Content Warning: Alleged violations of consent and descriptions of their nature (quoted from the judgement)
Yesterday, Zoe O’Connell reported upon the Court of Appeal judgement in the case of McNally vs R – the latest in a handful of sex-by-deception cases in the UK. Regardless of its conclusion, the framing and phrasing of much of the judgement is deeply concerning, particularly coming from Lord Justice Leveson who had appeared sympathetic in regard to establishment mistreatment of trans people at his inquiry into press ethics. However, I’d like to focus on an extremely pertinent question of law that I believe has been overlooked in the judgement.
If it’s not immediately apparent, I have no legal training and nothing in this analysis should be taken to consitute legal advice. As it is unclear from the available information how the appellant identifies their own gender, I’ll be using neutral pronouns throughout.

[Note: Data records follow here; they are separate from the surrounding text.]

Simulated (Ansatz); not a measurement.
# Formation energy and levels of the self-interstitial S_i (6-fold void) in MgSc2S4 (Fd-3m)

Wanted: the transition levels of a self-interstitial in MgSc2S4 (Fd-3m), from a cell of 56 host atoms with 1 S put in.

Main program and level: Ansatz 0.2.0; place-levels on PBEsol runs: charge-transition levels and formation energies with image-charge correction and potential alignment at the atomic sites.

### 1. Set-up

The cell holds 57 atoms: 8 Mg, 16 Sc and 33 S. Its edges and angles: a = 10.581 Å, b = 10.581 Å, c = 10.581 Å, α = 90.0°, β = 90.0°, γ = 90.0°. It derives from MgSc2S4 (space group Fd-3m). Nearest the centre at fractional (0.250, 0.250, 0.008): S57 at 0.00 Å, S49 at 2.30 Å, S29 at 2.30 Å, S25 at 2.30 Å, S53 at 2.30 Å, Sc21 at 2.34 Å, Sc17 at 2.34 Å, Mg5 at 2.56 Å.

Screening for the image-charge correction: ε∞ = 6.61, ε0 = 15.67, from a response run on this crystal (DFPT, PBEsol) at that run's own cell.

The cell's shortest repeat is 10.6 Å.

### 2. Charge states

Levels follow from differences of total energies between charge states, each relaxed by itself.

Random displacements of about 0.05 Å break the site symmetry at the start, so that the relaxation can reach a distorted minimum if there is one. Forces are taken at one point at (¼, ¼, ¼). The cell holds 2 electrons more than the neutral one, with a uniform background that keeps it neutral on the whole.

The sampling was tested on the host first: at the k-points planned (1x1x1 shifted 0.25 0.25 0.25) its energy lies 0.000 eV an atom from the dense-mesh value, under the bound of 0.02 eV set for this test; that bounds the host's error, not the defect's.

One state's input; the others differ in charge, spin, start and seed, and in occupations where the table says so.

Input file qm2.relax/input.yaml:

The relevant part of the appeal against conviction appears to rely upon the assertion that the appellant had been misinformed and, absent a guilty plea, no conviction would otherwise have been secured. Citing R(F) v DPP, Leveson notes that in determining cases of consent, “the evidence relating to ‘choice’ and the ‘freedom’ to make any particular choice must be approached in a broad commonsense way”. On the face of it this appears reasonable, notwithstanding the undertones of “I know it when I see it”.
In paragraph 26, Leveson contends the following (emphasis mine):
Thus while, in a physical sense, the acts of assault by penetration of the vagina are the same whether perpetrated by a male or a female, the sexual nature of the acts is, on any common sense view, different where the complainant is deliberately deceived by a defendant into believing that the latter is a male. Assuming the facts to be proved as alleged, M chose to have sexual encounters with a boy and her preference (her freedom to choose whether or not to have a sexual encounter with a girl) was removed by the appellant’s deception.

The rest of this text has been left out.